St. Louis Post-Dispatch

April 9, 1999, Friday, FIVE STAR LIFT EDITION

SECTION: EDITORIAL, Pg. C17, COMMENTARY COLUMN

LENGTH: 820 words

HEADLINE: WRITING A CHECK TO PUBLIC SCHOOLS MEANS MORE LOCAL CONTROL

BYLINE: Christopher S. Bond

BODY:


Americans instinctively know that educational opportunity is the key to achievement of the American dream. That is why we work so hard to make sure our children do their homework and we save for their college education.

Early in their lives, we try to put our children into the right preschools and read to them so that they will enter school ready to learn. But are our public schools ready to teach? Congress can take significant steps this year to reform education. Every five years, Congress rewrites the Elementary and Secondary Education Act (ESEA) law governing federal spending in elementary and secondary schools across the nation and will do so again this year. I hope Congress will consider my "Direct Check for Education."

The Direct Check plan would consolidate several Department of Education competitive grant programs into one flexible resource and return it directly to each local school district in America, based on the number of students who attend.

Schools would then be able to use the funds for any educational purpose. A school in Joplin, Mo., has different needs from one in New York City. Some schools need new teachers while some need to pay their current teachers more.

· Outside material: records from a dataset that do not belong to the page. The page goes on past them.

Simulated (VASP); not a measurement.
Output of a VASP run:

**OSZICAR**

Others are overcrowded and need new classroom space. Still others may need new textbooks or computers, or wish to begin an after-school program.

The beauty, and simplicity, of the Direct Check plan is that school officials would be able to spend the federal money on whatever education needs their school has, not on a narrow use prescribed by a Washington bureaucrat.

We must change the Education Act because parents are fleeing from the public schools in record numbers and sending their children to private schools, charter schools and parochial schools or even resorting to home schools. This shouldn't be necessary.

The publication of "Why Johnny Can't Read" in the 1940s sounded the first alarm that American education was less than it could be. Since then, debate has raged over policies and funding levels thought necessary to increase educational achievement.

Congress got in the game of education reform back in 1965 when it wrote the Elementary and Secondary Education Act, which funds a variety of programs designed to increase school and student achievement.

Since 1969, spending on education from all sources has increased nearly tenfold, from $ 68 billion to $ 564 billion in 1996. The federal government alone has created more than 760 education programs, scattered around 39 federal agencies, at a cost of $ 100 billion a year.

But while spending has accelerated, achievement has not improved. Since 1971, combined college entrance exam scores have gone down, and U.S. high school students have consistently performed worse than their counterparts throughout the world on math and science tests. Forty percent of our nations' fourth graders do not read at even a basic level.

Lack of achievement in urban schools is more alarming: Less than half of the freshmen entering our urban high schools even graduate, and two-thirds of urban students fail to achieve even basic levels on national standardized tests.

And where is all the taxpayer money going? According to the General Accounting Office, there are nearly 13,400 full-time jobs in the 50 states funded by the Department of Education. These employees are administering federal education programs at the state level for various state agencies and are being paid by federal tax dollars. In addition, the Department of Education has about 4,600 employees of its own.

Needless to say, a huge chunk of our federal education dollar is paying the salaries and overhead of an education bureaucracy rather than educating our children. Some analyses suggest that only 37 cents of the federal education dollar actually makes it into the classroom.

From "whole language" to "Goals 2000", Congress has fallen for, and funded, educational fads that have led nowhere. Good ideas proposed by well-meaning education policy makers have led to burdensome regulations, unfunded mandates, mounds of paperwork, and unwanted meddling. We have created a system where parents, teacher, and local school officials - those who know the kids' names - have less control over what happens in the school than Washington bureaucrats.

There is a simple solution to the Washington-knows-best boondoggle: Let parents, teachers, and local school administrators decide how to spend education money. Parents, teachers and local school boards are the key to true education reform, not Washington-based bureaucracies.

During the debate over education reform this year, will Congress finally realize what the road to hell is paved with and look at the "Direct Check" alternative to the countless programs and bloated bureaucracy?

Or will we continue to mean well and do harm to the educational and economic prospects of millions of children?